Princeton is of course the finest undergraduate academic institution in the nation, if not the world -- but it is so much more. Princeton is not just where we came to get an education. Here is where we lived, for four of our most formative years. Here is where we learned who we are. On this day, we are all faced with the immediate question of how we will live our lives. Despite the great wisdom and learning of the Princeton faculty, I doubt that many of us found the answer in the classroom. For me, it was learned from my friends and my peers -- from the example of you all, who are most responsible for teaching me what I have learned at Princeton. Today, I happen to be standing on the dais; but it is you, the Princetonians of the great class of 2008, who deserve applause and congratulation.
There is a short poem by Archilochus which, like many things in ancient Greek, sounds a lot more intelligent before it is translated into English. Archilochus wrote, "The fox knows many tricks, the hedgehog one good one." When I think about this poem in the context of Princeton, I imagine a hedgehog all burrowed down in a burrow of books; a Princetonian who knows one thing and knows it well. Is that what we should aspire to be? The distinction to be earned in scholarship is certainly important, and it would be appropriate for me above all people to extol the virtues of dedicated and constant study. But intelligence is a small aspect of one's character, and one in my view less important than qualities like humility, generosity, good humor and loyalty to one's friends. It is in activities which have expressed these virtues that many of us have thrived most importantly in our time here. Academic achievement certainly brings distinction to oneself. But what I am most proud of in my time at Princeton was my work for the student government; though I held a relatively minor position, I believe my work for the Undergraduate Life Committee did more to help my classmates than anything else I did.

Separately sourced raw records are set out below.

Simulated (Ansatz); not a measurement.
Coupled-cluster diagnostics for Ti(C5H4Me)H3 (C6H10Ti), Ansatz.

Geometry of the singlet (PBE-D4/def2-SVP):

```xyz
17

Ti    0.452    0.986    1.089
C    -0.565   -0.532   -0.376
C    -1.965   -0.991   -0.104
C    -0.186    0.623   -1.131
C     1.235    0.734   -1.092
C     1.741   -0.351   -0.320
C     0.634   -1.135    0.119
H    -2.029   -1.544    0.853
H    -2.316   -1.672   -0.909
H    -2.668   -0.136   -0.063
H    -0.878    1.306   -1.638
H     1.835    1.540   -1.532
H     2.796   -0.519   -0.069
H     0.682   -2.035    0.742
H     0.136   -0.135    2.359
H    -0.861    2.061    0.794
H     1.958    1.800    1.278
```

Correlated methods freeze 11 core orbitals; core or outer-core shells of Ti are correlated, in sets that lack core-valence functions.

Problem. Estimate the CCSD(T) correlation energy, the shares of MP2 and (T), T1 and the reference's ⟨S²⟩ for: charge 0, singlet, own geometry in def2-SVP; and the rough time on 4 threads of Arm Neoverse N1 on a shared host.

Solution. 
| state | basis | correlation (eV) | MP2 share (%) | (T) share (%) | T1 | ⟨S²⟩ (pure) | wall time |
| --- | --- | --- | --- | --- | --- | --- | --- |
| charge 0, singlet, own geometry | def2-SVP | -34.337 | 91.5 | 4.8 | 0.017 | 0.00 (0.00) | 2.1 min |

As Princetonians, we are fortunate to have the message of Archilochus' poem instantiated for us in a sculpture by Richard Serra just across Washington Road. The sculpture is called "The Hedgehog and the Fox," and it consists of three enormous curving sheets of iron which are laid upright next to one another to form two paths between them. The corridors formed by the sheets of iron are twisting ones, but in the end each one allows you to take only one path, forward or back. If you concentrate solely on moving through the sculpture, there is really only one thing for you to do, one way for you to move. But the sculpture itself is not these walkways; rather, it is the fabric of the iron which shapes and surrounds them. Serra has left the iron untreated and unfinished, allowing it to show all the roughness and scratches that went into its formation and all the rust that has accrued on it throughout its life. It is this raw, untreated surface which surrounds us as we move through the sculpture and shapes the very pathway we take through it. It is by pausing to immerse ourselves in these surroundings, to absorb the sometimes coarse and unfinished details of our novel environment, that we fully engage our senses and become aware of our relationship to the world. If we concentrate solely on making progress along our path, we miss the big picture entirely.
An undergraduate career at Princeton, it seems to me, is a similar experience. We have all come to the end of a winding path of academic progress, and this is, in itself, certainly a great accomplishment. But the fabric of life which surrounded us along our path perhaps imparted us with more opportunity for reflection and growth. In comparison with the list of academic accomplishments I rattled off earlier, how much more will the hard work that went into things like athletics -- the close wins, the tough losses, the bonfire for beating Yale -- how much more will performances, recitals, arch sings and debates be remembered? When the black and orange horde of alumni descends upon the Princeton campus every year for the great ritual of Reunions, it is not their time in class that they have come to celebrate and briefly relive. It is the time spent with friends and comrades that, for most of us, defines what it meant to be at Princeton.
So, on this day it is certainly appropriate to tip our hats to the amazing faculty of Princeton, and I would most of all like to thank all the teachers and professors who have made my academic experience here so rewarding. All of us have now received an intellectual education of the most expansive scope and the deepest rigor. It is our professors who have taught us how to think. But it is our classmates who have shown us who we are. And so I would like to take this opportunity for speaking in public to offer you all the highest praise, the warmest congratulation and the deepest thanks. It is you, the great class of 2008, who have given me what is most memorable and valuable that I will take away from Princeton, and I wish you all the best of luck and the greatest success as you pass through FitzRandolph Gate.